The JUMP Math Philosophy
The words that make up the acronym in JUMP Math explain the program’s philosophy succinctly. The underlying philosophy of the Junior Undiscovered Math Prodigies program is simple. It’s the belief that any student, be he gifted, average or with a learning disability, has the potential to excel in mathematics.
Founder John Mighton feels that the design of most math programs increase the skill divide amongst students. Those who come to school with a strong mathematical background and rudimentary skills have a leg up on students who come to school with less preparation. Typical math programs, he believes, multiply this gap instead of helping to level it out.

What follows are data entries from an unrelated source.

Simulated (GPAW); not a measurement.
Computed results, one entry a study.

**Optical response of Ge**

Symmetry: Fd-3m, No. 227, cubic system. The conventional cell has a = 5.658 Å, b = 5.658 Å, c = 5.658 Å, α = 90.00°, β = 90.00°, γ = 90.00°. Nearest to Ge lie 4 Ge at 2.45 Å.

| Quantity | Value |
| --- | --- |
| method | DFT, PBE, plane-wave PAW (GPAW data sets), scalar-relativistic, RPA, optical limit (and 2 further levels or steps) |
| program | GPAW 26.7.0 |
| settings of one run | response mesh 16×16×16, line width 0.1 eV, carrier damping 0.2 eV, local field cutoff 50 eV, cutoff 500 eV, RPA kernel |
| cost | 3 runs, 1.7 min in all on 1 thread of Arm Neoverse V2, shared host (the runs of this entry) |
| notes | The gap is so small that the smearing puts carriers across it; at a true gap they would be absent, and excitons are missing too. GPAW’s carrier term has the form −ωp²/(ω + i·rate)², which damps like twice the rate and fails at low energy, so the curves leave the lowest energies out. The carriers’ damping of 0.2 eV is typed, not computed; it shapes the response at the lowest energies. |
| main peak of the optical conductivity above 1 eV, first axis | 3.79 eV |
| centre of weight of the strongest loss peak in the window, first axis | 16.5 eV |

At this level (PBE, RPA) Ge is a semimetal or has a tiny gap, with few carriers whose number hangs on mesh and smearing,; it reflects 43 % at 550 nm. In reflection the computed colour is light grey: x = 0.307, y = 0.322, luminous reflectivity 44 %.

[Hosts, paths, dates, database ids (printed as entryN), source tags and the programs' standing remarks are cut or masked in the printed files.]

JUMP Math and Cognitive Learning Theory
JUMP Math approaches this problem by looking at the cognitive science of mathematical learning. Cognitive science research in the area of learning tells us that in order to truly master a skill or task, the knowledge of what’s needed to complete that task needs to be stored in long-term memory.
In order to transfer that knowledge from short-term memory to long-term memory, the learner needs to find the way to make the information his own, or, more simply, find a way to personalize the information.
In their paper, Designing Learning: Cognitive Science Principles for the Innovative Organization, Penuel, et. al. describes the cognitive science of learning as thus:
Learning, according to cognitive science, should no longer be viewed as a process of simply transmitting information from a teacher to a learner or from an expert to a novice. Rather, learning should be viewed as an active, constructive process, involving collaboration and reflection among people who learn through the course of their everyday activity.
JUMP Math provides this to students and teachers alike by breaking down mathematical learning into small “micro-steps.” Mighton alikens this process to a ladder. Each step may be small, but all are necessary. If you miss a step in the ladder, you’re not always able to keep climbing.
Who’s Using JUMP Math?
A number of students are getting a chance to build those mathematical ladders using JUMP Math. The program’s website estimates that around 85,000 school-age children are using JUMP math, in the classroom, at home or through tutoring sessions. Many schools in Canada have implemented JUMP in their classrooms, including schools in Vancouver, Edmonton, Winnipeg and Toronto.
After a grant-funded study in the Lambeth Borough of London showed great results in disadvantaged students who were struggling in math, the UK Department for Education and Skills included the program in their publication “What Works with Children with Mathematical Difficulties.” South Africa has echoed the UK’s conclusion of the program’s efficacy by using it as a tutoring tool for disadvantaged students.
In the United States, an April 2011 column in New York Times brought forth a slew of conversation and inquires from readers wanting to know more about the JUMP Math program. As schools are just begining to search for different teaching models as test scores make it more more evident that students’ math skills are suffering, it remains to be seen whether JUMP Math will gain popularity in U.S. public schools.